Defense

NSA program broader than previously described

Warrantless eavesdropping involves analyzing far-reaching web of communications data.

March 17, 2006

By Shane Harris

The Bush administration has assiduously avoided any talk about the actual workings of its program to intercept the phone calls and e-mails of people in the United States who are suspected of having links to terrorists abroad. Officials' unwavering script goes like this: Present the legal justifications for the president to authorize domestic electronic surveillance without warrants, but say nothing about how the National Security Agency actually does it -- or about what else the agency might be doing.

But when Attorney General Alberto Gonzales appeared before the Senate Judiciary Committee on February 6 to answer questions about the program, what he didn't say pulled back the curtain on how the NSA decides which calls and e-mails to monitor. The agency bases those decisions on a broad and less focused surveillance than officials have publicly described, a surveillance that may, or may not, be legal.

In a hearing that lasted more than eight hours, Gonzales, who didn't testify under oath, dutifully batted away senators' inquiries about "operational details" and stayed silent, under determined questioning by some Democrats, about other warrantless programs that the president might have secretly authorized. When the hearing finally ended, so did Gonzales's comments on the program.

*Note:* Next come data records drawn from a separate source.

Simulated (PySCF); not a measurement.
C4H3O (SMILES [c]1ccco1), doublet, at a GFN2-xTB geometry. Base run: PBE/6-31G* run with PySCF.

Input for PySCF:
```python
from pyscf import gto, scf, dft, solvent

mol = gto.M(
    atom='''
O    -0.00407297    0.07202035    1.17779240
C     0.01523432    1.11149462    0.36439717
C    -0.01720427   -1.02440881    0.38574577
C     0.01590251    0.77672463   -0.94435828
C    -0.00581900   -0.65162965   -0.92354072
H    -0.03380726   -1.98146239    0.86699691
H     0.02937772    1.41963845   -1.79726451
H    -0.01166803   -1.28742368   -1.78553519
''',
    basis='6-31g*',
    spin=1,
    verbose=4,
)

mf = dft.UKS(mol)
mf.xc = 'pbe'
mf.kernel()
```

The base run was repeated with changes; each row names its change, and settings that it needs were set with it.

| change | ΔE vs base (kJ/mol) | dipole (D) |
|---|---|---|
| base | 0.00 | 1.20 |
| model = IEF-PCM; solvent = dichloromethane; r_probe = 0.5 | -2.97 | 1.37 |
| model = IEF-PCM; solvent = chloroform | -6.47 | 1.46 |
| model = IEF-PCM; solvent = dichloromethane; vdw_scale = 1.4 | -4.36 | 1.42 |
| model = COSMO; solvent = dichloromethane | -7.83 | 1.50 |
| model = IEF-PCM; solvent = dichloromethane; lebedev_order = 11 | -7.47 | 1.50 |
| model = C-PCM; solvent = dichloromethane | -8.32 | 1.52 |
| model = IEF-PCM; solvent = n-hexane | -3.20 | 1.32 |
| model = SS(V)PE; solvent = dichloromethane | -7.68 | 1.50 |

Until 22 days later. On February 28, Gonzales sent committee Chairman Arlen Specter, R-Pa., a six-page letter, partly to respond to questions he was unprepared to answer at the hearing, but also "to clarify certain of my responses" in the earlier testimony. In the letter, Gonzales took pains to correct any "misimpressions" that he might have created about whether the Justice Department had assessed the legality of intercepting purely domestic communications, for example, as opposed to those covered by the NSA program, in which one party is outside the United States. The attorney general didn't say that Justice had contemplated the legality of purely domestic eavesdropping without a warrant, but he also didn't say it hadn't.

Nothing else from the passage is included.